It is a cute story when you are talking about a 6-year old but I get very frustrated when I witness adults who are denying themselves happiness by demanding fairness at every turn. The problem is many of us confuse fairness with equity. We think that we can only be happy if we always get the same things everyone else does . That we all must be treated equally. Fairness involves impartiality, consistency transparency. It means that when operating a business or playing a game all parties play by the same rules. Equity means result are equal. Most people use the claim "that's not fair," to demand they be treated exactly the same as ever one else. They are like a 6 year old child who is forced to eat a brown bag lunch when the other kids are getting junk food. Successful social transactions require fairness, but equity is demeaning.

Here's what I mean: If we demand everyone be treated the same their will be no winners or losers, no rewards, no consequences, no distinctions, only have and have nots. Who would want to excel in athletic pursuit if winners could not be recognized. We all know the reason communism failed was there was no incentive to improve. The fact is people are different, have differing abilities; there is no harm done in recognizing those distinctions, different sexes, different heights weight intellectual pursuits mean we will have different perceptions of reality and outcomes to our pursuits. That is just reality. It is not unfair. The fact that some people are born in Rwanda and some in Martha's Vinyard does not make one person better than the other. Their birth is not unfair, although their governments may not give them the same opportunities.

A demand for equity can result in harm. It usually means someone has the power to give rewards, and someone is in need. If everyone is treated equitably, no one can be allowed to advance, improve or change. Equity denies hope and justice.

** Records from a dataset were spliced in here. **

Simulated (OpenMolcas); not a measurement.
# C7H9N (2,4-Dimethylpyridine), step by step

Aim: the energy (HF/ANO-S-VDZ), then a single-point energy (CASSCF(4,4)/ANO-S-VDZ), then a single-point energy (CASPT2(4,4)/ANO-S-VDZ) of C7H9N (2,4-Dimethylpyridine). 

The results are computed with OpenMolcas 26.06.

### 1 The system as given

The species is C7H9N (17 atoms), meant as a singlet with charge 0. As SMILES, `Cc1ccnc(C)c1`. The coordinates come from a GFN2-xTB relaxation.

This past week the new owner of our company had a meeting to orient us about new policies. Under our prior owner all employees had casual dress on Fridays and weekends. Under the new owner for people who work traditional m-f; they will only have casual dress the last Friday of the month. This means those who work Saturday and Sunday will get to dress down 8 days a month, while those who work 40 hours weeks will only get one day a month. Many employees complained to the new owner "that's not fair." How silly! I don't work Saturday and Sunday. I am at home with my family doing Saturday and Sunday kind of things. It does not hurt me that some of those who do not have the privilege of having weekends off dress down. What do I care? I can assure you if the policy changes those of us who only can where jeans one day a month will not get more casual days. What will happen is those who work Saturday and Sunday will lose the privilege. This will not result in equity, because most who work Saturday and Sunday do not work Friday. They will wind up with no casual days. The demand for equity (in the name of fairness) will not result in everyone being treated the same. Rather it will further disenfranchise people. It will merely create one group who has fewer casual days than they had before and one group who has none. Demanding that everyone be treated the same only creates one group of halves and one group of have nots.

This is the fallacy of fairness. People who are happy are willing to live with inequities. There always be people who have more money, more opportunity and more privilege than me. I do not want to take anyone else's privilege away, because I can't have it. All I want is for us all to live by the same rules. Fairness means we all have the same opportunity to succeed or fail. It is a childish and unrealistic and harmful to pursue equity. This is why capitalism is superior morally to socialism. Building a social system on collective equity merely builds disparity between have and have not. Capitalism gives everyone the same opportunity and those who make the most of the opportunities get the most gain. Some one tell me how that is unfair?